Trump’s Pledging Big Investment in Venezuelan Oil. The U.S. Oil Industry Has Been Silent.

Industry experts called plans to get oil companies to spend billions and potentially provide subsidies “preposterous” and “kind of absurd.”

Donald Trump

Alex Brandon/AP

The United States’ oil industry appears wary of President Donald Trump’s repeated pledges that companies are going to spend billions of dollars upgrading decrepit Venezuelan oil infrastructure following the capture of Nicolás Maduro.

The companies themselves have stayed largely silent since Saturday, when Trump promised that the American oil industry would “go in, spend billions of dollars, fix the badly broken infrastructure, the oil infrastructure, and start making money for the country.”

None has provided on-the-record statements about their plans beyond Chevron, which said it was focused on protecting its assets in the country. And the American Petroleum Institute, the leading industry association for American oil and gas companies, has not met with the Trump administration about this issue.

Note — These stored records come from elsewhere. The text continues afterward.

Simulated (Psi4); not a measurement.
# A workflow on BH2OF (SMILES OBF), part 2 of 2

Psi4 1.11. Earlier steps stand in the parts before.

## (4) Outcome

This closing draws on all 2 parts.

Rather, oil analysts have made clear that American and multinational oil giants don’t have an economic incentive to pony up investments in Venezuela, despite it being home to the largest oil reserves in the world.

Unless the Trump administration can address the serious safety issues, fear of regime instability, and longstanding legal concerns, the president’s pledge to “take the oil” remains a giant question mark.

“I really don’t know, who are the players that win from this?” said Ed Hirs, an energy markets analyst and professor at the University of Houston. “It’s not obvious, that’s for sure.”

One Democratic House staffer who works on oil and gas issues described the entire conversation about Venezuelan oil as “kind of absurd.”

The global price of oil has dropped so low that companies have been laying off staff and slowing production, creating an environment that would make it difficult to justify billions of dollars in new production in a country with a notoriously unstable business environment.

Oil companies are reporting declines in activity and continued pessimism about future outlooks, according to the two most recent quarterly energy surveys from the Dallas Federal Reserve.

“Decreasing oil prices are making many of our firm’s wells noneconomic,” one firm wrote in the most recent survey.

In that context, asking companies to invest billions to increase production in a different country and eventually drive global prices down further makes little sense, the House staffer said.

“The price, the economics of it, do not work out right now. Again, if they’re going to make any sort of significant investments, it’ll be years and years away,” this staffer said.

Trump suggested that the United States would subsidize investment in Venezuelan energy infrastructure during a Monday interview with NBC News.

A senior White House official said that outreach to oil companies has already begun and will continue, led by Energy Secretary Chris Wright and Secretary of State Marco Rubio.

On the record, White House spokesperson Taylor Rogers said that oil companies are “ready and willing to make big investments in Venezuela” and that “American oil companies will do an incredible job for the people of Venezuela and will represent the United States well.”

The only American oil company currently operating in Venezuela is Chevron, and it is the company best positioned to make some early investments that could boost production. Though Chevron has permission to operate in the country, it has not been allowed to invest, and changes on those restrictions could lead to upgrades that would increase oil output by a few hundred thousand barrels (a relatively small amount), Homayoun Falakshahi, head of crude oil analysis at data analytics firm Kpler said during an industry analysts’ briefing Tuesday.

Oil refineries on the Gulf Coast, which are designed to process the heavy crude specific to Venezuela, and not the light crude produced in the U.S. Permian Basin, would also benefit from an increased flow of Venezuelan crude oil.

But an industry source told NOTUS that those refineries view Venezuelan crude as a nice-to-have, not something they need or have been hoping for.

Ultimately, oil companies need stability, safety and a good legal framework to operate — and they also will need a clear financial incentive, according to a Tuesday report from Wood Mackenzie, a leading energy research and consulting firm.

The investment options in Venezuela offer none of those things — especially given the country’s history of nationalizing refineries, and the lack of clarity about the country’s leadership going forward.

“Venezuela is a long term play. Post-2030 the Permian may have peaked, other big sources may have depleted, so a giant resource is valuable. But it also means that none of this big, new production is happening anytime soon,” said David Goldwyn, chairman of the Atlantic Council Global Energy Center’s Energy Advisory Group and a former State Department envoy for international energy affairs.

The reality that Trump even suggested subsidies indicates the administration is aware of the complications of this venture.

“No company will build a business based on government subsidy,” Goldwyn said.